Griqua people

Griqua

Adam Kok III, Kaptein of the Griquas, 1848.
Total population
(Unknown c. 2 to 5 million)
Regions with significant populations
South Africa, Namibia
Languages
Afrikaans, English, Korana
Religion
The Griqua Church (Protestantism)
Related ethnic groups
Coloureds, Khoikhoi, Namaqua, Basters, Oorlam, Afrikaners

The Griqua (/ˈɡrkwə/; Afrikaans Griekwa, sometimes incorrectly called Korana) are a subgroup of South Africa's heterogeneous and multiracial Coloured people, who have a unique origin in the early history of the Cape Colony.

Similar to another Afrikaans-speaking group at the time, the Trekboers, they originally populated the frontiers of the infant Cape Colony.Their semi-nomadic society mobilised into commandos of mounted gunmen. Also like the Boers, they migrated inland from Cape Town, and established several states in what is now modern South Africa and Namibia.

Under apartheid they were classified as "Coloured" and have since mostly integrated with other mixed-race populations in South Africa.

Name

The Griqua are a racially and culturally mixed people who originated in the intermarriages and sexual relations between European colonists in the Cape and the Khoikhoi living there in the 17th and 18th centuries.

The mixed-race groups that developed in the early Cape Colony had different names for themselves. "Bastaards", "Basters", "Korana", "Oorlam" and "Griqua" were a few of them, with each group often having a preference. Like the Afrikaners, these groups frequently migrated inland to escape colonial rule.

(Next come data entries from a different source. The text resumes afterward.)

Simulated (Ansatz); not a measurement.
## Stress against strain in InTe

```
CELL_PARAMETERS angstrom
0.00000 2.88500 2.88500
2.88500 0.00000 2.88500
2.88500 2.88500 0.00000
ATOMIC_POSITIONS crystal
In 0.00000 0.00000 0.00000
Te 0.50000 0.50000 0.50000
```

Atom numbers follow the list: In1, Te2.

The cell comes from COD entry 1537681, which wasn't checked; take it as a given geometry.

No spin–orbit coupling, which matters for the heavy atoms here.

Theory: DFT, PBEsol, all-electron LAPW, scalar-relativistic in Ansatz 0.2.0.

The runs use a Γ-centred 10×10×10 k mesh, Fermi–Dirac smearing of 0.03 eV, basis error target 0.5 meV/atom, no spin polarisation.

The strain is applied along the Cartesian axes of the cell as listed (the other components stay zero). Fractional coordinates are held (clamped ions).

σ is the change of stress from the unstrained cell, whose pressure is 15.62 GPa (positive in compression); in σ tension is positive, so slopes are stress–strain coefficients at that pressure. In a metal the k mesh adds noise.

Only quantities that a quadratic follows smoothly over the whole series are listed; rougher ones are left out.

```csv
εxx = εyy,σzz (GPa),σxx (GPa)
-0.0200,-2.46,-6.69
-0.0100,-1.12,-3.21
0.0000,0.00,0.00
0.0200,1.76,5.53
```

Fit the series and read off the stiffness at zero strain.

According to Isaac Tirion, the Khoi name "Griqua" (or "Grigriqua") is first recorded in 1730 as referring to a people living in the northeastern section of the Cape Colony.[1] In 1813 Rev. John Campbell of the London Missionary Society (LMS) used the term for a mixed group of Chariguriqua (a Cape Khoikhoi group), 'bastaards', Koranna, and Tswana living at the site of present-day Griekwastad (formerly "Klaarwater").[2] The British found their "proud name", Bastaards, offensive, so the LMS called them Griqua.

Because of a common ancestor named Griqua and shared links to the Chariguriqua (Grigriqua), the people officially changed their name to the Griqua.[3]

History

Origin and early history

Mixed-race "Afrikander" trek-boer nomads in the Cape Colony, ancestral people to the great Griqua migration.
An early drawing of a street scene in Griquatown, Griqualand West

The Dutch East India Company (VOC) did not intend the Cape Colony at the Southern tip of Africa to become a political entity. As it expanded and became more successful, its leaders did not worry about frontiers. The frontier of the colony was indeterminate and ebbed and flowed at the whim of individuals. While the VOC undoubtedly benefited from the trading and pastoral endeavours of the trekboers, it did little to control or support them in their quest for land. The high proportion of single Dutch men led to their taking indigenous women as wives and companions, and mixed-race children were born. They grew to be a sizeable population who spoke Dutch and were instrumental in developing the colony.

These children did not attain the social or legal status accorded their fathers, mostly because colonial laws recognised only Christian forms of marriage. This group became known as Basters, or bastards. The colonists, in their paramilitary response to insurgent resistance from Khoi and San people, readily conscripted the Basters into commandos. This ensured the men became skilled in lightly armed, mounted, skirmish tactics. Many recruited to war chose to abandon their paternal society and strike out and live more the way their maternal lines did. The resulting steady stream of disgruntled, Dutch-speaking, trained marksmen leaving the Cape hobbled the Dutch capability to crew their commandos. It also created belligerent, skilled groups of opportunists who harassed the indigenous populations the length of the Orange River. Once free of the colonies, these groups called themselves the Oorlam. In particular, the group led by Klaas Afrikaner became notorious. He attracted enough attention from the Dutch authorities to cause him to be rendered to the colony and banished to Robben Island in 1761.[4]

The Griqua Migration

David Arnot, 19th-century Griqua lawyer and diplomat.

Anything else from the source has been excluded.